Monday, 1 December 2014
Tory failure ahead of the Autumn Statement
Today: Tory failure ahead of the Autumn Statement
The Tories’ failure to tackle the cost-of-living crisis has helped cost the Exchequer £116.5 billion – leading to higher borrowing and broken promises on the deficit.
The price tag, equivalent to almost £4,000 for every taxpayer, is based on new research from the House of Commons Library being published by the Labour Party.
This shows that low pay and stagnant salaries, combined with soaring housing costs and the failure to tackle root causes of increased welfare bills, means that over the course of this Parliament:
• Income tax receipts have fallen short of forecasts by more than £66 billion.
• National Insurance Contributions are £25.5 billion lower than expected.
• Spending on social security is £25 billion higher than planned.
Building a recovery that works for everyday people is the real test of the Autumn Statement. But that isn't a separate priority from tackling the deficit. Building a recovery that works for most people is an essential part of balancing the books.

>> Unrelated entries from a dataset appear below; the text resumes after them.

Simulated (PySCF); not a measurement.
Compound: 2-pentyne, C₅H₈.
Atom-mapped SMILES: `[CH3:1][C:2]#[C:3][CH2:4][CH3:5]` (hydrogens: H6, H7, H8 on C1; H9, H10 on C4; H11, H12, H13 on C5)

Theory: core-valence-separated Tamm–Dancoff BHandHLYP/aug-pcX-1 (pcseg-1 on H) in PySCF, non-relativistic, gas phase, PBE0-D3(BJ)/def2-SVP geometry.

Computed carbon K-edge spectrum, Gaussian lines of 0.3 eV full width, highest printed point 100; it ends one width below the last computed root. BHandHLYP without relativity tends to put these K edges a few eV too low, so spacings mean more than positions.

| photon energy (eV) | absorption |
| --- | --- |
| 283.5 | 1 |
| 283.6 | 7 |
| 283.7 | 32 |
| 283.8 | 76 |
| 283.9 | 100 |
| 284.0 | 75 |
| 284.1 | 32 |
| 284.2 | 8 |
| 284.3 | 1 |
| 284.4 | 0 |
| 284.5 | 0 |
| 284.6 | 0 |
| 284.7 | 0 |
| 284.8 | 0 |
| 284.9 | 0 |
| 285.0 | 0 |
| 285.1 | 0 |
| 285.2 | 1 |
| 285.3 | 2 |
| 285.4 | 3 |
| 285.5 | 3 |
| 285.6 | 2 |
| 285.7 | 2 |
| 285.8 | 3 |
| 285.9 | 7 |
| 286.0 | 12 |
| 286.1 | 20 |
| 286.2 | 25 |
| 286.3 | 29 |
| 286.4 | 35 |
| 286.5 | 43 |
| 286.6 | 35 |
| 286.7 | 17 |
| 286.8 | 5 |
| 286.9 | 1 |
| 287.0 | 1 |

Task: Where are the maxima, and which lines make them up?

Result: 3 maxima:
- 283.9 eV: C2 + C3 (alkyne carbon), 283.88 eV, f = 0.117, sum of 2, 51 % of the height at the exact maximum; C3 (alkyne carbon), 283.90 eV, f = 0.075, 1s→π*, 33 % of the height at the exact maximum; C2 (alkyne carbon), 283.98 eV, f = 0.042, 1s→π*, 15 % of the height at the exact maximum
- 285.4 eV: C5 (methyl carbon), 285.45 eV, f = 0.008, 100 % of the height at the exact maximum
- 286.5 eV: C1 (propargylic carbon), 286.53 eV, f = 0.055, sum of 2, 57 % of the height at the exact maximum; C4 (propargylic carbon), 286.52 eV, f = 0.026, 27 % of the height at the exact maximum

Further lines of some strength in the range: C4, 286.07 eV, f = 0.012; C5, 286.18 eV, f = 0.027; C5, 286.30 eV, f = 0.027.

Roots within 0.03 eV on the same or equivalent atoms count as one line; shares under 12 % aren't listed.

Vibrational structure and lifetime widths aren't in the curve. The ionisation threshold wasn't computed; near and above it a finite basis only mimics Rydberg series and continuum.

Britain's public finances have been weakened by a Tory-led Government overseeing stagnant wages which keep tax revenues low.
Ed Miliband's priority as Prime Minister will be tackling that cost-of-living crisis so that hard work is properly rewarded again, so that our children can dream of a better future, so that our public services including the NHS are safe.
Background - facts on Tory failure
• The most recent Annual Survey of Hours and Earnings found that in the last year, full-time wages grew by just 0.1% – the smallest rate of annual growth since the series began and well below the rate of inflation.
• Real wages have fallen more in the last year than they did in the previous two years while real median wages for all employees have fallen by more than £1,600 a year since 2010.
• Over the course of this Parliament working people are set to see the biggest fall in wages of any Parliament since 1874-1880. And it’s set to be the first time since the 1920s that people are worse off at the end of the Parliament than they were at the beginning.
• There are currently 4.9 million workers earning less than the living wage – a figure that has increased from 3.4 million in 2009 – and a recent report by the Joseph Rowntree Foundation found that around 60% of those who moved into work in the last year are paid less than the living wage.
• There are currently more than 1.3 million people working part-time because they can’t get a full-time job – an increase of almost 250,000 since the General Election. This failure for people to be able to work the hours they need means they are ever more reliant on tax credits and benefits to help make ends meet.
• The Office for National Statistics calculates that there are 1.4 million zero-hours contracts in the economy and in some companies they have become the norm.
To read Labour's full pre-Autumn Statement briefing document, "Tory Britain: Squeezing the middle not the deficit", click here.
Today: George Osborne's spin on the NHS has already unravelled
George Osborne has not found an extra £2 billion for the NHS, as he claims, but instead is proposing to recycle funds already in the Department of Health budget. This is crisis cash because of the fragile financial state of the NHS after the Government’s £3 billion reorganisation.
The Chancellor's spin is of no help at all to an NHS in real crisis now. George Osborne is offering nothing to ease the pressure this winter and only false promises for the future. This will only reinforce the view that David Cameron and George Osborne simply can’t be trusted with the NHS.
Labour’s plan is fully funded and will give the NHS £2.5bn a year over and above the plans left by this Government.
Labour has set out a new plan for Britain's future, a plan that works for ordinary families, rewarding the hard work they do and saving the NHS they rely on.
The Tories can’t build a better future for working people because they stand up only for a privileged few. With the NHS going backwards and a recovery which works just for a few, working people can’t afford five more years of David Cameron.
You can’t trust Nick Clegg and the Liberal Democrats. They broke their promises and have been too weak to stand up to the Tories.
UKIP can't stand for working people: they're more Tory than the Tories, a party made up of Tory people, promoting Tory policies, bankrolled by Tory donors.